Despite the federal government shutdown, federal prosecutors and public defenders are at work – at least for the next two weeks – and criminal court hearings are being held in the U.S. courts of Virginia.
But those on the job are worried about when they will get paid, and many other employees of the U.S. attorney’s offices are on furlough without any guarantee of payment for the lost time, according to Timothy Heaphy, the U.S. attorney for the Western District of Virginia.
“It’s causing a lot of uncertainty and consternation,” Heaphy said of the shutdown.
While government lawyers involved in criminal prosecution are at work, those involved with civil litigation, victims’ services and community outreach are deemed “nonessential,” Heaphy said.
“All the other things we do beyond our core mission of criminal cases have come to a halt,” he said.
Heaphy said he had planned to attend a summit conference on human trafficking in Richmond on Friday, but will not be going because it is not deemed an essential function of his office.
The federal public defenders in Virginia say their offices are funded for the next ten business days, with uncertainty after that.
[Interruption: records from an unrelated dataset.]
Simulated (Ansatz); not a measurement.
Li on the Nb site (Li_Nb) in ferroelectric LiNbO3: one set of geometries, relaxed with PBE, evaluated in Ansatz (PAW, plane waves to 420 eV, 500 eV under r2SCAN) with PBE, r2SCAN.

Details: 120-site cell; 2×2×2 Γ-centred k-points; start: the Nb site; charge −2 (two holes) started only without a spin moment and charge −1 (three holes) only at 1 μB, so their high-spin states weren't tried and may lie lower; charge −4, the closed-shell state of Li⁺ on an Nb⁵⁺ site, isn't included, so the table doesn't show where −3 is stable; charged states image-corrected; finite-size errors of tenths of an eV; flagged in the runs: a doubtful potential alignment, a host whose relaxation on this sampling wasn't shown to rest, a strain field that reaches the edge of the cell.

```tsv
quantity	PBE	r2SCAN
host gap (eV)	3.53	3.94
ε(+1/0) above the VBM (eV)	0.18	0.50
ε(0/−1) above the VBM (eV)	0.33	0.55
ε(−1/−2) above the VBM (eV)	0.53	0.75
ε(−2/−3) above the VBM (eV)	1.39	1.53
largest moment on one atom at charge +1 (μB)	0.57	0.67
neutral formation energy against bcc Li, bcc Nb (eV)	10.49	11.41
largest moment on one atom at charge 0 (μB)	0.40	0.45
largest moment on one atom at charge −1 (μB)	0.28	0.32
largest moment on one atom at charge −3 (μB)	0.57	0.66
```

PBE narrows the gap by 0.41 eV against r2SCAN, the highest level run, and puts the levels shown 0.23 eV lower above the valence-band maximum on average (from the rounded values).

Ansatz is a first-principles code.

“If the government shutdown persists more than ten working days, the judiciary will have to follow the same procedures as other parts of the government in determining who is essential and who is not essential,” said Michael S. Nachmanoff, the federal public defender for Virginia’s Eastern District. “Essential employees will be required to work but will not be paid until the shutdown is resolved,” he said.
“Of course, we have constitutional obligations to fulfill and court deadlines to meet. We will not let down any of our clients. But this is a terrible, demoralizing and outrageous position to be in after suffering a 10 percent cut in our budget in FY 2013, 10 days of furloughs over the past six months and the loss of more than 10 percent of our staff through retirements and layoffs,” Nachmanoff said in an email.
The number of defenders working without pay after Oct. 15 would depend on what happens in the prosecutors’ offices, said Larry Shelton, the public defender for the Western District.
“The number of employees furloughed will be determined, in large part, by the number of furloughs at the U.S. attorney’s office,” Shelton said. “If they continue their normal operation, we will follow suit.”